After the hippos (and the human characters, they’re pretty great, too), what I appreciate most about Gailey’s storytelling is that it is character-driven, and she’s not self-indulgent with her world-building. We’re not led on unnecessary side-quests so the author can showcase all the pages and pages of elaborate thinking she did about the world she created. The story moves swiftly from act to act, drama to drama. Gailey accomplishes all the worldbuilding we need in a few paragraphs, a doling-out of select details, and a reliance on the reader to bring a cultural awareness of the genre to the table. I’ve been exposed to enough Westerns and Mark-Twain riverboat iconography that I don’t need those things described to me. And if another reader doesn’t have that exposure, it’s still not necessary to understand and enjoy the story, because the point is the characters and the story, not the boats and buildings that make up the setting. The unique element of the story is the hippos, and they are characters in their own right, rather than accessories, each a unique personality and companion to their human riders (or feral monsters providing gruesome Jaws-style horror).
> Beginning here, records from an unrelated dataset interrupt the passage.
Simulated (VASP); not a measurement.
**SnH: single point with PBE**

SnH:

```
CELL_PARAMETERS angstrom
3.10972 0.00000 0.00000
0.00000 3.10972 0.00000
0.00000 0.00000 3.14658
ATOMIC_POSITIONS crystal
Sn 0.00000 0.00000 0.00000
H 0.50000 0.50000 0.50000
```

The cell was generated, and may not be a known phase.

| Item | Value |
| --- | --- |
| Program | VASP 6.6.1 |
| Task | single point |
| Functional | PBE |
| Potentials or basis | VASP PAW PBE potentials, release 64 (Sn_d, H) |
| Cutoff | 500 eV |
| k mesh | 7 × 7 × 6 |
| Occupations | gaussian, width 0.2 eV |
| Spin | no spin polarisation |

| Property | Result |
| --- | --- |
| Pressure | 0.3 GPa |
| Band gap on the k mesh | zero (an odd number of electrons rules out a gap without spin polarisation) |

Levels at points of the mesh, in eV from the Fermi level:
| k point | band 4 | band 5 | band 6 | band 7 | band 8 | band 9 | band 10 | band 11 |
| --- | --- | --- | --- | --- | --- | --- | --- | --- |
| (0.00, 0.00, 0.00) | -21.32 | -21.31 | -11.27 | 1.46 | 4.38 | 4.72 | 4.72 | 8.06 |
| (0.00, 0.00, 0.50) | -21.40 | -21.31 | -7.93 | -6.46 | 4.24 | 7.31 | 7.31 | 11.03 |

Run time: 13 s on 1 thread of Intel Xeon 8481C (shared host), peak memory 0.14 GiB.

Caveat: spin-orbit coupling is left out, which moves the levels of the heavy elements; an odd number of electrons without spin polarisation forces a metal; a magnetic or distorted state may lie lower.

After I finished reading American Hippo (such a great way to kick off 2019!), I found an essay Gailey wrote for Tor.com confessing her anxiety about her sparse worldbuilding in the face of the extreme worldbuilding some authors find satisfying and enjoyable but others find intense and overwhelming, and the fun she had making the map that appears on the inside covers of the book. I think she has nothing to worry about. I am on board for more hippos, or whoever and whatever else she wants to write about.
I hope its hippos, though. More hippos, please.